Yes 5 in an afternoon is a handful. My shoulders are still sore as heck!
Unfortunately all good things must come to an end. Got back State side late last night. Heading to Cumberland to trout fish in a few weeks when my boy is home on leave. It will be fun, but I suspect difficult pulling in those little Brown's and Rainbows in comparison to the big Kings. But hey that's fishing! Till then I'll just keep tying, and that other thing called work . I will post a few more pics as I get settled in and readjusted to the climate.
OUCH! The hook removal was our guides other service. By the last day I was taping up my fingers I set the hook twice on a big one just about the same time he decided to run. That line will burn right through the skin.
That ratio is about right. It's all about not having slack in the line when hooking them and keeping the line straight with the rod.

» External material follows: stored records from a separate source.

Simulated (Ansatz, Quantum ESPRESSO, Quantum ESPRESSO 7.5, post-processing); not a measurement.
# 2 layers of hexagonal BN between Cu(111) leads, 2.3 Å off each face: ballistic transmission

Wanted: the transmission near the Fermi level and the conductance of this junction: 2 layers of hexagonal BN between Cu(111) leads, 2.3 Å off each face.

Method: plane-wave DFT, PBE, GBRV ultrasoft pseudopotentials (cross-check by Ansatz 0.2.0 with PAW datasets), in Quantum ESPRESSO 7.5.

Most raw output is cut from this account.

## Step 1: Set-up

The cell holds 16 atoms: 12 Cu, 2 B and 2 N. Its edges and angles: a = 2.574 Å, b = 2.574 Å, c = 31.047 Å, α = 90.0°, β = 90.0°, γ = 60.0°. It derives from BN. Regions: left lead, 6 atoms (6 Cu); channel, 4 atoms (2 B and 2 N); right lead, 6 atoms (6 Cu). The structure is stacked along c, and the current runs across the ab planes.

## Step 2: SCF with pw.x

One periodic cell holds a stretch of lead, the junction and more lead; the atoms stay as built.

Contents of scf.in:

It was an expensive trip when it cam to equipment. Broke to Sage rods, one reel went down and 6 lines broke. Rod are under warranty thank God, still $75 bucks a line hurts. But hey that's fishing.
If the truth was to be known I am sure there is no one out there who fly fishes and has not been struck with the fly , sometime , especially on a forward cast. I know a lot of fly fishermen who believe in the catch and release program and they pinch the barbs down on there hooks , myself being one of them .
I also enjoy a good fresh fish dinner and as far as the catch and release program it is good for the fish and even the angler when he hooks himself.
Fishing by your self in some open water it really pays to have the barb on the hook pinched down , especially on a windy day. :roll:
PS. Sometimes the catch of the day is not a fish.
Couldn't agree more with you Chuck.
We catch and release all the tarpon we catch, I understand they are not that good to eat anyway.
A few facts on tarpon, the main reason you mostly catch tarpon that are around the 80 pound range is because that is as big as the male tarpon gets. The females however get huge. My buddy hooked a 225 pound (a very fat 6 footer) female and we estimated the fish to be almost 50 years old. That said, one day while we were fishing a small boat of locals sped out with 7 or 8 guys in it. They had hooked a 180-200 pound tarpon. As soon as they had it along the side of the boat one guy proceeds to beat it to death with a club. It saddened me knowing a 50 year old fish was no longer in the sport of catch and release. I guess they were hungry!
As to getting hooked. I've learned quickly to not watch what I'm doing when casting, but what my partner or guide is doing while casting. There were a few very close calls. I figured if I hooked one of them then I would get me pay back soon enough. Once you've heard the whiz of a fly singing inches from your ear you start learning the native tongues for certain words rather quickly.